Let's say you are party $I$, and your friend is party $J$, secret values are $a$ and $b$. The result of the multiplication would look like:
a.b = (a_i \oplus a_j) . (b_i\oplus b_j) = (a_ib_i) \oplus (a_ib_j) \oplus (a_jb_i) \oplus (a_jb_j)
$I$ and $J$ already have these shares and need no communication for $a_ib_i$ or $a_jb_j$. But for $(a_ib_j)$ and $(a_jb_i)$, they do need other's input. $I$ selects a random value r and creates a table with four entries depending on the values of $I$'s and possible values of $J$ with entries $e$ like $r \oplus a_ib_j \oplus a_jb_i$.

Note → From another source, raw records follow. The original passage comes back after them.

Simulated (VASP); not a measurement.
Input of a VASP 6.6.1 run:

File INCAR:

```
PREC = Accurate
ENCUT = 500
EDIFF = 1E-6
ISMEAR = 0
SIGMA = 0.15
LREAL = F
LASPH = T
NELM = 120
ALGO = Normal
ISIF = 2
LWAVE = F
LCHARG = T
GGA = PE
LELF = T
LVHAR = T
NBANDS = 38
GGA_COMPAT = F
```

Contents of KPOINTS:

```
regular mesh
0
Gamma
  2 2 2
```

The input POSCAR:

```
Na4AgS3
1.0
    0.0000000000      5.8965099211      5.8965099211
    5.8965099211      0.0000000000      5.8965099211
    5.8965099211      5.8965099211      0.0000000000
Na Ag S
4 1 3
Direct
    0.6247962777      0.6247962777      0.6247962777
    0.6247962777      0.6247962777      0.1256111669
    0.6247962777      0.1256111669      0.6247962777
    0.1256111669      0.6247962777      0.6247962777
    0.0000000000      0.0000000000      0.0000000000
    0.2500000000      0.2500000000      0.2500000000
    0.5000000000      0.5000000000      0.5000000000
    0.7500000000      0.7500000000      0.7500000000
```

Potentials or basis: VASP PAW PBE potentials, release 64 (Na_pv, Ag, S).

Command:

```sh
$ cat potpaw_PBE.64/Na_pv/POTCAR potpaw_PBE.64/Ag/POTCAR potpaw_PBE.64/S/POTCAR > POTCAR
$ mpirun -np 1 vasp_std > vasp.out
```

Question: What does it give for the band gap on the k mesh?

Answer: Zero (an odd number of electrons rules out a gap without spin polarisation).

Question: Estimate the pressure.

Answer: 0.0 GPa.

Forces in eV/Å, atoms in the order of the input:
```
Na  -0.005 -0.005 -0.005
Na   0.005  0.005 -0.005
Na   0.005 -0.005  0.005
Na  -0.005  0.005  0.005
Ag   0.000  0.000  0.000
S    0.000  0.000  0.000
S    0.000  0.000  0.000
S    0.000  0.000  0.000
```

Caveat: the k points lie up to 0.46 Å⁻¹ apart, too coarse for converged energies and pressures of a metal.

a_j = 0,b_j &= 0: e = r \\
a_j = 0,b_j &= 1: e = r \oplus a_i \\
a_j = 1,b_j &= 0: e = r \oplus b_i \\
a_j = 1,b_j &= 1: e = r \oplus a_i \oplus b_i \\
Although these entries look confusing, note that $J$ already knows $a_j$ and $b_j$ values. And any if these entries are $0$, then look at the equation $r \oplus a_ib_j \oplus a_jb_i$. This would have one or two entries evaluate to $0$. That is why the table was constructed that way. Clearly, if $I$ and $J$ engages in a 1-out-of-4 Oblivious Transfer protocol now, then $J$ can only retrieve one entry from the table. So $I$ would be having the random number $r$ and $J$ would be having the computed value xor'ed with $r$. Meaning they share the multiplication result but not the result itself.